Gas burning furnaces are among the most commonly used heating systems due to their efficiency, affordability, and dependability. Despite furnaces being common and a relatively old technology, individuals are frequently at a loss when it comes to knowing what they should expect from owning and using a gas burning furnace.
Will A Gas Burning Furnace Cause Your Home To Smell?
Homeowners will frequently assume that having a gas burning furnace will contribute to their homes having unusual smells and odors. However, a properly functioning furnace system should not produce any smells or odors outside of a temporary burning odor when it is activated for the first time after many months. This smell is due to the dust that collected on the furnace burning off. If you find that this burning odor regularly occurs or fails to stop after several minutes, it may indicate that the furnace is needing to be serviced, and it should not be used until the appropriate repairs are made.

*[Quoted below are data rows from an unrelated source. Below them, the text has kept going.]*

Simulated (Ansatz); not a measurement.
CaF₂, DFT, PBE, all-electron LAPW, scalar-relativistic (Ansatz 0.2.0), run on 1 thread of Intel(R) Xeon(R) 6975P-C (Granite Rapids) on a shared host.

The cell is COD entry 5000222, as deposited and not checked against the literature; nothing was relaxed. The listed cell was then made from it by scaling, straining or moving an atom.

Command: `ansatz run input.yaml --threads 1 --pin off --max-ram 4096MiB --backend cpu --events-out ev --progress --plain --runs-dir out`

Is It Cost-Effective To Opt For A Smaller Furnace Than You Need?
Furnace replacement is a major but unavoidable expense. To make these costs more manageable, individuals may be tempted to choose a furnace that is smaller than what they actually need. This can lower the cost of the initial purchase, but it can lead to sizable expenses. An undersized furnace will lack the power to properly heat your home, which can result in it burning more fuel and running for far longer. This can increase your fuel costs while also making the furnace more likely to suffer mechanical issues due to wear.
Will You Need To Do Anything To Prepare The Furnace For Winter-Time Use?
When the winter months are approaching, steps should be taken to prepare the furnace for use. Homeowners may be intimidated by this work, but it will involve little more than thoroughly cleaning and inspecting the furnace along with changing its air filter. This will remove much of the dust that could cause problems for the unit when it is first activated.
Is Condensation On The Furnace Problematic?
Condensation can collect on the exterior of the furnace. This problem occurs most frequently during the spring and summer months due to the air having more moisture and the exterior of the furnace being cool to the touch. Condensation can eventually damage the furnace by corroding it. Using humidity control devices can be the most efficient way of minimizing the amount of wear that condensation can cause to your furnace's exterior.